2. The system of claim 1 , said first set of mathematically descriptive statistics of subscribers having a first set of anonymized subscriber identifiers, and said second set of
mathematically descriptive statistics of subscribers having a second set of anonymized subscriber identifiers.
3. The system of claim 2, said first set of anonymized subscriber identifiers having no common identifiers with said second set of anonymized subscriber identifiers.
4. The system of claim 2, said method further comprising:
receiving a third set of mathematically descriptive statistics of subscribers, said third set of mathematically descriptive statistics of subscribers having non- anonymized subscriber identifiers.
5. The system of claim 4, said method further comprising: identifying a first subscriber within said third set of mathematically descriptive statistics of subscribers, said first subscriber being identified with a first non- anonymized subscriber identifier;
searching said aggregated database to identify a second record within said aggregated database having a match with said first subscriber; and
associating said first non-anonymized subscriber identifier with said second record.
6. The system of claim 2, said method further comprising:
receiving a first anonymized subscriber identifier, said first anonymized subscriber
identifier being opt-out for participation in said aggregated database; and removing at least one record associated with said first anonymized subscriber identifier from said aggregated database.
7. The system of claim 2, said response comprising a third set of anonymized identifiers, said method further comprising:
receiving a fourth set of anonymized identifiers, said fourth set of anonymized identifiers being a subset of said third set of anonymized identifiers; and
transmitting at least a first portion of said fourth set of anonymized identifiers to said first telecommunications network.
8. The system of claim 7, said method further comprising:
transmitting a first set of subscriber contact instructions, said first portion of said fourth set of anonymized identifiers corresponding with said first set of anonymized subscriber identifiers to said first telecommunications network.
9. The system of claim 2, said aggregated database being accessible outside of said first
telecommunications network and outside of said second telecommunications network.
10. The system of claim 2, said first set of mathematically descriptive statistics having at least one statistic not found in said second set of mathematically descriptive statistics.
11. The system of claim 2, said method further comprising:
comparing said first set of mathematically descriptive statistics with said second set of mathematically descriptive statistics to identify a first subscriber in said first set of mathematically descriptive statistics having a similarity to a second subscriber in said second set of mathematically descriptive statistics; and labeling said first subscriber and said second subscriber as the same subscriber when said similarity is in excess of a predefined threshold.

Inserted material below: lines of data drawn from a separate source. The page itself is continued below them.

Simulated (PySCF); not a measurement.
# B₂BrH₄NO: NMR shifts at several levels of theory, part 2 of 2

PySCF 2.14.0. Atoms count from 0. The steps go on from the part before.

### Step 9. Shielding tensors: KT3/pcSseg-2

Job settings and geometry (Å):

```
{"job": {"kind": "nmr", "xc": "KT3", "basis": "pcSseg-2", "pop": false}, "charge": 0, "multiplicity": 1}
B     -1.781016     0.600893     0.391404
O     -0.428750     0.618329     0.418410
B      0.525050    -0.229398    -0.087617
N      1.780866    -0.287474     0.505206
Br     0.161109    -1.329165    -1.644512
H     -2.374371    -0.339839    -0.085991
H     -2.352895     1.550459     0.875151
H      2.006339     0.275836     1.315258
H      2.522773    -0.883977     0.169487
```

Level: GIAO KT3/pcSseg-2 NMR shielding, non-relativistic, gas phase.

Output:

12. The system of claim 11, said method further comprising:
said predefined threshold being a statistical confidence greater than 99.9%.
13. A method performed on at least one computer processor, said method comprising:
receiving a first set of mathematically descriptive statistics of subscribers, said first set of mathematically descriptive statistics being semantic-free and being calculated from a first telecommunications network;
receiving a second set of mathematically descriptive statistics of subscribers, said second set of mathematically descriptive statistics being semantic-free and being calculated from a second telecommunications network;
aggregating said first set of mathematically descriptive statistics of subscribers and a said second set of mathematically descriptive statistics of subscribers into an aggregated database;
receiving a query request;
processing said query request against said aggregated database to generate a query
response, said query response comprising data derived from said aggregated database; and
transmitting said query response.
14. The method of claim 13, said first set of mathematically descriptive statistics of subscribers having a first set of anonymized subscriber identifiers, and said second set of
mathematically descriptive statistics of subscribers having a second set of anonymized subscriber identifiers.
15. The method of claim 14, said first set of anonymized subscriber identifiers having no
common identifiers with said second set of anonymized subscriber identifiers.
16. The method of claim 14, said method further comprising:
receiving a third set of mathematically descriptive statistics of subscribers, said third set of mathematically descriptive statistics of subscribers having non- anonymized subscriber identifiers.
17. The method of claim 16, said method further comprising: identifying a first subscriber within said third set of mathematically descriptive statistics of subscribers, said first subscriber being identified with a first non- anonymized subscriber identifier;
searching said aggregated database to identify a second record within said aggregated database having a match with said first subscriber; and
associating said first non-anonymized subscriber identifier with said second record.
18. The method of claim 13, said method further comprising:
receiving a first anonymized subscriber identifier, said first anonymized subscriber
identifier being opt-out for participation in said aggregated database; and removing at least one record associated with said first anonymized subscriber identifier from said aggregated database.
19. The method of claim 13, said response comprising a third set of anonymized identifiers, said method further comprising:
receiving a fourth set of anonymized identifiers, said fourth set of anonymized identifiers being a subset of said third set of anonymized identifiers; and
transmitting at least a first portion of said fourth set of anonymized identifiers to said first telecommunications network.
20. The method of claim 19, said method further comprising:
transmitting a first set of subscriber contact instructions, said first portion of said fourth set of anonymized identifiers corresponding with said first set of anonymized subscriber identifiers to said first telecommunications network.
21. The method of claim 13, said aggregated database being accessible outside of said first telecommunications network and outside of said second telecommunications network.
22. The method of claim 13, said first set of mathematically descriptive statistics having at least one statistic not found in said second set of mathematically descriptive statistics.
23. The method of claim 13, said method further comprising:
comparing said first set of mathematically descriptive statistics with said second set of mathematically descriptive statistics to identify a first subscriber in said first set of mathematically descriptive statistics having a similarity to a second subscriber in said second set of mathematically descriptive statistics; and labeling said first subscriber and said second subscriber as the same subscriber when said similarity is in excess of a predefined threshold.
24. The method of claim 23, said method further comprising:
said predefined threshold being a statistical confidence greater than 99.9%.